Today, the crisis of Turkey is both a crisis of capitalism and a crisis of the Republic.

To the extent that it is a crisis of capitalism, of a financialized regime of accumulation, its own internal business cycles are synchronous with the cycles of global capitalism. Even though the current economic crisis takes the form of stagflation (a high inflation rate combined with recession), its driving factor is the increased default risk of the highly-leveraged corporate sector. The Justice and Development Party (AKP), governing an economy fully-integrated to the international financial system since 2002, enjoyed the benefits of global liquidity as it consolidated its hegemony. Today, as the crisis hits corporations and households alike, Turkish President Recep Tayyip Erdoğan and the AKP resort to anti-imperialist jargon to pass the proverbial buck, and cover up their helplessness in the face of the vast scope of the crisis.

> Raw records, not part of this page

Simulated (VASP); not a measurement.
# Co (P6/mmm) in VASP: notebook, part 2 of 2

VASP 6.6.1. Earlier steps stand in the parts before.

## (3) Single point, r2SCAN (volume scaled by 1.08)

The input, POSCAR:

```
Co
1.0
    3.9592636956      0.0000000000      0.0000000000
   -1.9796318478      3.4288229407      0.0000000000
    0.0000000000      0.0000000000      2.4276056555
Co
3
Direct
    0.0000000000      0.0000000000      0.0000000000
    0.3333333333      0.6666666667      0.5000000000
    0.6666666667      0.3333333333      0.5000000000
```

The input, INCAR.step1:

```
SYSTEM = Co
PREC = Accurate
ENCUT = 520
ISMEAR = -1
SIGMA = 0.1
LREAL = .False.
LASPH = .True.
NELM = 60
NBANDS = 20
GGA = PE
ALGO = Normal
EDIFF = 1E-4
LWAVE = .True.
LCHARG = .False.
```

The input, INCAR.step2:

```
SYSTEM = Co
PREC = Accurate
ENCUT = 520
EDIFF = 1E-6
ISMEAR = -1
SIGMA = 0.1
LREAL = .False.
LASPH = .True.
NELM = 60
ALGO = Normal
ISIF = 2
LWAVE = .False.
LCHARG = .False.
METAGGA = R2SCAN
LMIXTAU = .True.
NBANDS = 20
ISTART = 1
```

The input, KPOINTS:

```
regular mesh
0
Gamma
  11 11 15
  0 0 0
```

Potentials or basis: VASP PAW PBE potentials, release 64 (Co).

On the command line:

At first glance, Turkey’s crisis has manifested itself as a currency crisis resulting from capital flight. A deeper look identifies Erdoğan and his quixotic fight with the so-called “interest-rate lobby” as the culprit behind Turkey’s currency meltdown. A still deeper examination identifies the offender as Erdoğan’s increasingly dirigiste (state directed) deformation of the country’s financial system, originally established in response to the Turkish economic crisis of 2001 by Kemal Derviş, then a senior economist at the World Bank. The economist Daron Acemoğlu, for example, explains this crisis as a product of “the decline of economic and political institutions over the past decade” and calls for a return to the AKP’s early golden years, when “more inclusive economic institutions [were] guaranteed by democratic institutions.”[1] More critical political economists such as Ümit Akçay and Ali Rıza Gürgen, however, contend that this institutionalist analysis does not cut deep enough.[2] They agree that Turkey’s crisis is structural. But unlike those who see the source of the problem in Erdoğan’s drift away from the neoliberal model of the Derviş reforms upheld by more inclusive political institutions, they argue that the neoliberal model itself is the cause of the crisis.

To the extent that it is a crisis of the Republic, the internal borders (between Muslims and non-Muslims, Turks and Kurds, Sunnis and Alevis) that the Republic has come to govern and manipulate since its establishment in 1923 have spilled over onto the rest of the Middle East, be it in the form of a conflict between Sunni Jihadists and Kurdish-led Syrian Democratic Forces (SDF) in Afrin, an impasse with the United States over their support of SDF to the east of the Syrian Euphrates, Turkey’s fresh opposition to an independent Kurdish state in northern Iraq, or a split with Saudi Arabia and its allies over the Muslim Brotherhood in Egypt and beyond.

Exacerbating the crisis, without a doubt, is Erdoğan’s drive to consolidate power under the new executive presidential system. One can equally argue, however, that Erdoğan’s authoritarian push toward a permanent state of emergency after the failed coup attempt of 2016 was an inevitable response to the failure of the state bureaucracy, split between its Islamist-nationalist “Gülen” and ultra-nationalist “Ergenekon” wings, to hold itself and the Republic together.

The AKP’s Hegemonic Bloc

In the aftermath of the 2001 crisis, the AKP came to power in 2002 and gradually constructed its hegemony through combining a neoliberal institutional architecture with a financialized form of populism.[3] The Derviş reforms establishing an independent Central Bank and a whole host of semi-autonomous regulatory agencies and boards, combined with the Erdoğan government’s commitment to fiscal discipline, provided the institutional guarantees for international financial capital to consider Turkey a viable destination for both long-term direct and short-term portfolio investment. This financial infusion provided the conditions under which the AKP, charged by Erdoğan’s political charisma, induced various classes to join its hegemonic project.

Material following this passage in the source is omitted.